Giant ‘warrior wasp’ discovered with jaws longer than its legs
It sounds like a creature envisioned in a B-grade horror movie: a giant, predatory wasp with jaws so large that they drag when it walks. But that’s exactly what entomologist Lynn Kimsey of the University of California, Davis, encountered during a recent expedition to the remote Indonesian island of Sulawesi, according to the UC Davis Department of Entomology.
The new species, dubbed a “warrior wasp” due to its huge ninja-like mandibles, is a terrifying sight up close. It is also being called the “Komodo dragon” of the wasp family due to its intimidating size. Males can measure in at over two and a half inches, jaws included.
“Its jaws are so large that they wrap up either side of the head when closed. When the jaws are open they are actually longer than the male’s front legs. I don’t know how it can walk,” noted Kimsey, who is also director at the Bohart Museum of Entomology.
Luckily it prefers to dine on insects, but if threatened there’s little doubt it could leave a sizeable mark on human flesh too.
Though the wasp belongs to the genus Dalara, Kimsey plans to name the species “Garuda” after the part-human, part-eagle mythical beast that is well-known as a national symbol in Indonesia.
The wasp was discovered in the Mekongga Mountains in southeastern Sulawesi, a little-explored Indonesian island between Borneo and New Guinea that Kimsey has called “one of the world’s top three islands for biodiversity — that along with Australia and Madagascar.” Aside from wasps of legendary size, the island is also home to dwarf buffalo called anoa, palm civets, and colonial spider webs that can stretch for acres.

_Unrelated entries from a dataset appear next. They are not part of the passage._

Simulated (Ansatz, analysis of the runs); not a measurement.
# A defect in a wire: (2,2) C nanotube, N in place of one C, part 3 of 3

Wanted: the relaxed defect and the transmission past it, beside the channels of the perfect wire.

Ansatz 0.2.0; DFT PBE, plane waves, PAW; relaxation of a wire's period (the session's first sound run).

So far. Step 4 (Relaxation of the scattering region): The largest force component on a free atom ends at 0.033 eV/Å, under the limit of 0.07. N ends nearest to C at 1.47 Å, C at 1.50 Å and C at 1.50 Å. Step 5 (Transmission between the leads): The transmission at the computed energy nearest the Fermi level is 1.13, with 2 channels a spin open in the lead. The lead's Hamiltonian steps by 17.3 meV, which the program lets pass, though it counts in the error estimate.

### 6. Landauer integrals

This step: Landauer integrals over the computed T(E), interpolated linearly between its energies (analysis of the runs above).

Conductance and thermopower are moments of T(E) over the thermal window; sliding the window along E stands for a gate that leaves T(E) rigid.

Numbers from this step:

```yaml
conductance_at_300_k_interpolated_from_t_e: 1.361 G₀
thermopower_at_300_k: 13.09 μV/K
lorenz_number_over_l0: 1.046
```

Kimsey is part of a team of researchers who received a five-year, $4 million grant to study the island’s rich biodiversity. So far in her three trips to Sulawesi, she estimates that hundreds — maybe even thousands — of new species could be catalogued. Kimsey hopes that the discovery of the warrior wasp and other surprising new animals will help raise awareness of how unique and precious the region is.
“There’s talk of forming a biosphere reserve to preserve this,” she said. “There are so many rare and endangered species on Sulawesi that the world may never see.”